And, honestly, I don’t blame them. This is a terrific car and because it works so well as a daily, you can use more of it more of the time and that must be the most important element in any car, more so one that offers so much performance and excitement.
However, the most interesting thing about the €50,000 JCW I drove is the fact it is a special edition dedicated to the life and racing achievements of one Patricia Moss, aka Pat Moss. Younger sister to racing legend Sir Stirling Moss, and wife to Swedish rally driver Erik Carlsson, Pat Moss won three international rallies overall and took to the podium another seven times.
Moss won the Ladies European Rally Championship five times and, in 1962, she became the first driver in history to win a Rally in a Mini, beating the competition to take victory at the Tulip Rally in the Netherlands, among an entry list of no less than 144 cars. Funny fact, not only was she faster than some big names in motorsport like Rauno Aaltonen, Joachim Walter or Gunnar Andersson, she beat her soon-to-be husband as well.

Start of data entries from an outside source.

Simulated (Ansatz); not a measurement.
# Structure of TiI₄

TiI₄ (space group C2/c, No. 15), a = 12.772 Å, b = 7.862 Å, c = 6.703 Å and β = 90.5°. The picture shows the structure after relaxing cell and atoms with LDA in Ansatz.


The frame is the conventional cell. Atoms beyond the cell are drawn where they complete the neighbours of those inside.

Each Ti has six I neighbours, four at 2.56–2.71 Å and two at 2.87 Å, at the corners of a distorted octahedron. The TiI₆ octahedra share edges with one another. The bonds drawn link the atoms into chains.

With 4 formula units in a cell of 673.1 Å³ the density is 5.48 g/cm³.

Ann Wisdom, Moss’s co-driver, retired from her racing career at the end of the event as she was pregnant with her first child. And get this: the father was the rally’s runner-up, Peter Riley! You can’t make this stuff up.
The Pat Moss edition comes with a series of details that set it apart from standard JCW models, such as the tulip motif throughout the car, the white line across the front hood with the entry plate of Moss and Riley’s Mini 737 ABL or the inscription on the door sills Noordwijk-Monte Carlo-Noordwijk 2500km, a reference to the Tulip Rally route.
Pat Moss’s signature can be seen on the front bumper and in front of the passenger on the dashboard, whereas a stylized representation of the engine’s pistons by the left side of the steering wheel shows an ‘M’ and a ‘W’, for Moss and Wisdom.
I was surprised to see Mini coming up with such an homage model, but genuinely happy that they did. I hope it brings the name of this pioneering driver to a younger generation and that they understand that the Mini rallying story began with these women in 1962.
Two years later, Paddy Hopkirk turned this tiny British machine into a legend when he won the most famous rally in the world: the Monte Carlo. A Mini would go on to win overall twice again in 1965 and 1967.